Suppose $r \geq 2$ is an integer, and let $m_{1}, n_{1}, m_{2}, n_{2}, \cdots, m_{r}, n_{r}$ be $2 r$ integers such that

$$

|m_{i} n_{j}-m_{j} n_{i}|=1

$$

for any two integers $i$ and $j$ satisfying $1 \leq i<j<r$. Determine the maximum possible value of $r$.

**INMO 2021, Problem 2**

Find all pairs of integers $(a, b)$ so that each of the two cubic polynomials

$$

x^{3}+a x+b \text { and } x^{3}+b x+a

$$

has all the roots to be integers.

**INMO 2021, Problem 3**

Betal marks 2021 points on the plane such that no three are collinear, and draws all possible line segments joining these. He then chooses any 1011 of these line segments, and marks their midpoints. Finally, he chooses a line segment whose midpoint is not marked yet, and challenges Vikram to construct its midpoint using only a straightedge. Can Vikram always complete this challenge?

Note: A straightedge is an infinitely long ruler without markings, which can only be used to draw the line joining any two given distinct points.

**INMO 2021, Problem 4**

A Magician and a Detective play a game. The Magician lays down cards numbered from 1 to 52 face-down on a table. On each move, the Detective can point to two cards and inquire if the numbers on them are consecutive. The Magician replies truthfully. After a finite number of moves the Detective points to two cards. She wins if the numbers on these two cards are consecutive, and loses otherwise.

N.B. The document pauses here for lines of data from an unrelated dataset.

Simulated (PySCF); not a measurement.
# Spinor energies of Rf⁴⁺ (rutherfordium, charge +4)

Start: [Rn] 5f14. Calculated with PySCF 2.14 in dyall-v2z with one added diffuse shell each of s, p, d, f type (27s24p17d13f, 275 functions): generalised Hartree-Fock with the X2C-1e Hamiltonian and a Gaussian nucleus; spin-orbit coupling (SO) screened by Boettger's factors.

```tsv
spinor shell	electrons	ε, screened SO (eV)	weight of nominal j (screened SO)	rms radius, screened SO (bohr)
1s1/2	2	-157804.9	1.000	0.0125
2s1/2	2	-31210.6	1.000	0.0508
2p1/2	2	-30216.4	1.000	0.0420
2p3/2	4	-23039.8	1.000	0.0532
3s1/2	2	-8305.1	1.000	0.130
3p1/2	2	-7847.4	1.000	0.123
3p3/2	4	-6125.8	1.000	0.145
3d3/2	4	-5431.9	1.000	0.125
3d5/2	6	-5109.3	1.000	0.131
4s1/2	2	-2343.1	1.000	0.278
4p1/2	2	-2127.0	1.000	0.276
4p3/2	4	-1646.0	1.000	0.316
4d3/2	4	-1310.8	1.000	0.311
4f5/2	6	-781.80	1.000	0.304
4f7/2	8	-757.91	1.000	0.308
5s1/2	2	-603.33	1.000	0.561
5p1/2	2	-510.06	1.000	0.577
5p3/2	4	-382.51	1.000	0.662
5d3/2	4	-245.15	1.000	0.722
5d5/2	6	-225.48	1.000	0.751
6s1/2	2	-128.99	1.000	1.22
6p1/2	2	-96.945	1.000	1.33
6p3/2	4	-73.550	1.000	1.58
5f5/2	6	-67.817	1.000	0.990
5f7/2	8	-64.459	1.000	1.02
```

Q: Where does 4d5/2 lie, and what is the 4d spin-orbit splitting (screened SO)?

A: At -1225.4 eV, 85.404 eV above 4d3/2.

Prove that the Detective can guarantee a win if and only if she is allowed to ask at least 50 questions.

**INMO 2021, Problem 5**

In a convex quadrilateral $A B C D, \angle A B D=30^{\circ}, \angle B C A=75^{\circ}, \angle A C D=25^{\circ}$ and

$C D=C B$. Extend $C B$ to meet the circumcircle of triangle $D A C$ at $E$. Prove that $C E=B D .$

**INMO 2021, Problem 6**

Let $\mathbb{R}[x]$ be the set of all polynomials with real coefficients, and let deg $P$ denote the degree of a nonzero polynomial $P .$ Find all functions $f: \mathbb{R}[x] \rightarrow \mathbb{R}[x]$ satisfying the following conditions:

- $f$ maps the zero polynomial to itself,
- for any non-zero polynomial $P \in \mathbb{R}[x]$, $\textrm{deg} f(P) \leq 1+\textrm{deg} P$, and

for any two polynomials $P, Q \in \mathbb{R}[x]$, the polynomials $P-f(Q)$ and $Q-f(P)$

have the same set of real roots.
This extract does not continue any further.